With the summer grilling season at its peak I’d be remiss if I didn’t urge you to try one of my backyard barbecue favorites… rosemary, cracked pepper & mint grilled leg of lamb. Last Easter I rhapsodized to you over the flavor of grilled Colorado lamb chops but it can be challenging grilling a bunch of individual chops for a large group so the best alternative when you have lots of guest is a boneless, butterflied leg of lamb. Grilling a succulent leg of lamb couldn’t be easier. It is marinated a day ahead, grilled over high heat to set a nice crust, and then finished in lower heat until cooked to medium rare.
I’ve prepared this many times and always get the same surprised response from my guests about how mild the flavor is and how tender the meat is.
This is due to two reasons. Firstly, Colorado lamb is the best on the planet and, secondly, this form of cooking ensures that it will be tender, juicy and incredibly flavorful. The added plus here is that lamb is excellent when served just at room temperature so you don’t have to scramble around at the last minute trying to make sure it’s served hot right off the grill. In fact, as with all grilled and roasted meats and poultry, it’s best when allowed to rest for a while before cutting and serving, but hey, I’m not telling you grill masters anything you don’t already know right?

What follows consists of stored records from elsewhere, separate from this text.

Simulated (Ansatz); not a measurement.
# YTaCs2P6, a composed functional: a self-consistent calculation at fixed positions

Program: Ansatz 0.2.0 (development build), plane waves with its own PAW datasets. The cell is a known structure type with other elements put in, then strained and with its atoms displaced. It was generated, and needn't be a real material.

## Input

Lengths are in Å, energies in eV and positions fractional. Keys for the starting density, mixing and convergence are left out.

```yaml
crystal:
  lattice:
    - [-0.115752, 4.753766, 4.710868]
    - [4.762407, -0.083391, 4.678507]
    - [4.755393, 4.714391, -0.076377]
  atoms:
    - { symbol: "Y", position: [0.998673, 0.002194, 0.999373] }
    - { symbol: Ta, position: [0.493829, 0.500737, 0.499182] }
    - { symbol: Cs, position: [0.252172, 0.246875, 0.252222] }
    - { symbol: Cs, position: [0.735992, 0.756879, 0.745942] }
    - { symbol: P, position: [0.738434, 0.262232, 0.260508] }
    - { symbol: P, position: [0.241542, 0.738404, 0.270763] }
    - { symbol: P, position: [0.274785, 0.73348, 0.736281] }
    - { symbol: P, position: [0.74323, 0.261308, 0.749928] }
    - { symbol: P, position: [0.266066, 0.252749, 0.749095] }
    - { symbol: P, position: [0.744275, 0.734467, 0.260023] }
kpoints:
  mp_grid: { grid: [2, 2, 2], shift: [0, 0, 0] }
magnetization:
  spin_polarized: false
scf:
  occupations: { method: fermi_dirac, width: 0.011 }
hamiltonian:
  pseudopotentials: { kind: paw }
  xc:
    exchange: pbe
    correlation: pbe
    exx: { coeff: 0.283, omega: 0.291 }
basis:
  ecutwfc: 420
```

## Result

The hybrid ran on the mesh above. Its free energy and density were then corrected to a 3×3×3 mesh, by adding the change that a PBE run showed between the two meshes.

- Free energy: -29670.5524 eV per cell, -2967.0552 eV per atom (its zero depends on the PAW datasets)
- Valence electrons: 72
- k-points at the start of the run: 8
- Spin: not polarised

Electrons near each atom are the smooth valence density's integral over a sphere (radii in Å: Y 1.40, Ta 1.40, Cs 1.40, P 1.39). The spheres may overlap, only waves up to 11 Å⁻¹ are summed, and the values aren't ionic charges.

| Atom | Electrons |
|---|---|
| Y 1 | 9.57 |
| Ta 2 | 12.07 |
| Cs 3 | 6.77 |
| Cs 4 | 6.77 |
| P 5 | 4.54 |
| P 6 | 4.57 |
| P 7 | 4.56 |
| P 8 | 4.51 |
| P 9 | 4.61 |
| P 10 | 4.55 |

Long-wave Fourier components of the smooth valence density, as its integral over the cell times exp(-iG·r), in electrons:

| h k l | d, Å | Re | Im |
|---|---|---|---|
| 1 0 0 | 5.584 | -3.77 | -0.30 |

I’m also including a recipe for a classic French potato dish that I think begs to be served with grilled lamb. In France this dish is known as ‘Gratin Dauphinois’ which is a classic potato dish from the south eastern region of France. Yeah I know, what’s a regional French dish doing in a regional American restaurant blog? Well years ago I morphed the classic American ‘au gratin potatoes’ that I grew up with into this version and there’s simply no other potato dish that compares. It’s a rich and indulgent dish scented with fresh garlic, nutty gruyère cheese and lots of heavy cream… get over it.
Recipe – Grilled Marinated Boneless Leg of Lamb
» 3 TBS Olive oil
» 1/8 cup Chopped rosemary
» 2 TBS Chopped fresh mint
» 6 each Garlic cloves, chopped
» 1 each Boneless leg of lamb, 2½ to 3 pounds, not-rolled and tied, lamb should be butterflied so it is relatively the same thickness
» 1 TBS Kosher salt
» 1 TBS Cracked black pepper
Place first 4 ingredients in large ziplock bag and stir to combine. Add lamb, close back securely and toss until lamb is well coated on all sides. Place in fridge for 3-4 hours. Remove from fridge, place on large platter, and season both sides with salt & pepper. Allow to sit for 45 minutes.
Meanwhile, prepare charcoal fire or heat if using propane grill. Drain any excess oil off the lamb so as to avoid flare-ups and carefully place it fat side up on the hottest part of the grill. Turn the lamb frequently until you achieve a nice crusty char on all sides, including the fat side.
Move to a cool side of the grill, cover, and allow to cook until internal temperature reaches 125 degrees (for medium rare) in the center when probed with an instant read thermometer. Remove from heat, place on platter, cover lightly with foil and allow to sit 15 minutes. Slice into ¼” slices and serve with potato gratin and arugula salad.
Recipe – Gruyere & Garlic Potato Gratin
» 3 each Russet potatoes
» 1 cup Shredded gruyere cheese
» 2-3 each Garlic cloves, minced
» 2 TBS Butter
» As needed Kosher salt
» As needed White pepper
» 1-1/2 cup Heavy Cream
Butter the bottom of an 8″ pie pan with 1 tablespoon butter and sprinkle 1/3 of the garlic around the bottom. Peel russet potatoes and using a mandolin or food processor slice them into 1/8 slices. Working quickly so the potatoes to not discolor, layer the bottom of the plate with the potatoes, then sprinkle lightly with gruyere and about a 1/8 teaspoon of salt and white pepper. Repeat this layering process adding minced garlic in every other layer until plate is filled.
Pour heavy cream over entire top of the potatoes and dot with the remaining tablespoon of butter. Bake in a 350 degree oven for 30 minutes or until lightly browned. Cover lightly with foil and continue to bake until tender then you push a paring knife through the center to the bottom. Allow to sit 20 minutes before serving.